Petitioner maintains that his induction was illegal on the following grounds:

(1) That he was afforded a formal appearance by the Board on April 12, 1943, but was not permitted to appeal thereafter pursuant to sections 625.1 and 625.2 of the Regulations.

(2) The Lancaster Board refused to transfer his file to the Buffalo, New York, Appeal Board which has jurisdiction over the area in which petitioner is employed.

(3) The Board failed to classify him IV-F following his rejection at the induction station on May 17, and again on July 12, 1943.

Sections 625.1 and 625.2 of the Selective Service Regulations provide in substance for the right in every registrant to an appearance before a local Board after classification, if he files a written request therefor within 10 days after the local Board has mailed a notice of Classification (form 57) to him. Section 625.2 requires the fact of the registrant’s appearance to be entered in the Classification Record (form 100) and that the Board shall thereafter “again classify the registrant in the same manner as if he had never before been classified,” and mail him notice on the Notice of Classification (form 57), and further that this shall be followed by the same right of appeal as in the case of an original Classification.

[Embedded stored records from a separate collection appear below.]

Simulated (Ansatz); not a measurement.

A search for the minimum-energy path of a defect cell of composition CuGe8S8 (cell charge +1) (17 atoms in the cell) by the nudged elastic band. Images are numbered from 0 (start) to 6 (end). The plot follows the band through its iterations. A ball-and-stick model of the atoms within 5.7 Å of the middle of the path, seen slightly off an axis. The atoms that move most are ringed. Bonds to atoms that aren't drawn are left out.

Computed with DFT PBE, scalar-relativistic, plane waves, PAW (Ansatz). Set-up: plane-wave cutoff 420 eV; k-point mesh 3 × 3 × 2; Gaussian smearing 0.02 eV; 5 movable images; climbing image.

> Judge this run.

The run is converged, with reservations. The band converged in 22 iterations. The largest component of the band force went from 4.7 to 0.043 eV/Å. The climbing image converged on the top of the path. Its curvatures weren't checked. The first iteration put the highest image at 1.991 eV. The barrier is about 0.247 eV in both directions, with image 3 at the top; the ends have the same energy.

*50From an examination into the intent and purpose of these sections relating to an appearance it is clear that it was the aim of the regulations to provide that every registrant be entitled to one formal appearance as of right before the Board after a change in classification by the Board. Demand for this formal appearance is to be made in writing, but this requirement, under familiar rules of law, may be waived by both the registrant and the Board. Limitation of the right to an “appearance” to 10 days after a re-classification except after a classification itself determined upon an “appearance” shows that the intent and purpose of the regulations are to afford one “appearance” only as of right. Any other construction would result in giving the registrant endless opportunity to avoid induction.

It is further noted that the Board in its discretion may grant the registrant a second or further appearance and re-open his case. This latter power is analogous to the power of a court to grant a new trial.

Petitioner had his formal appearance as of right on March 1, 1943. He then presented himself to the Board, minutes were taken of the proceedings, and his testimony was reduced to writing; an entry of the hearing date, time and his presence were made in the Classification Record, and a notice of Classification (form 57) was mailed to him stating in print his right to appeal.

Did the Board on April 12, 1943, grant him another “appearance” and reopen his case? An inspection of the evidence proffered does not show any new matters which were not known to petitioner on or before March 1, 1943, but it is obvious that the affidavits submitted and testimony taken set forth facts that were known to petitioner before March 1, 1943, and no excuse is offered why they were not then presented. Petitioner never requested a formal appearance on April 12, 1943, and the Board never treated it as an “appearance”, and made no entry on the “Classification Record.” No form 57 was mailed. Under these circumstances, bearing in mind the intent and purpose of the regulations, it is obvious that the hearing granted petitioner on April 12, 1943, was not a formal “appearance”, but rather a hearing granted by the Board to enable petitioner a presentation of his case to them to persuade them to re-open his classification. This they then declined to do as was fully within their power. See United States ex rel. Filomio v. Powell, D.C., 38 F.Supp. 183.

Petitioner’s attempts to appeal were, therefore, not timely, his appeal rights were waived, and his request that his appeal be transferred to the Buffalo Appeal Board was moot. No prejudice to or deprivation of petitioner’s legal rights thus appears in the proceedings to this point.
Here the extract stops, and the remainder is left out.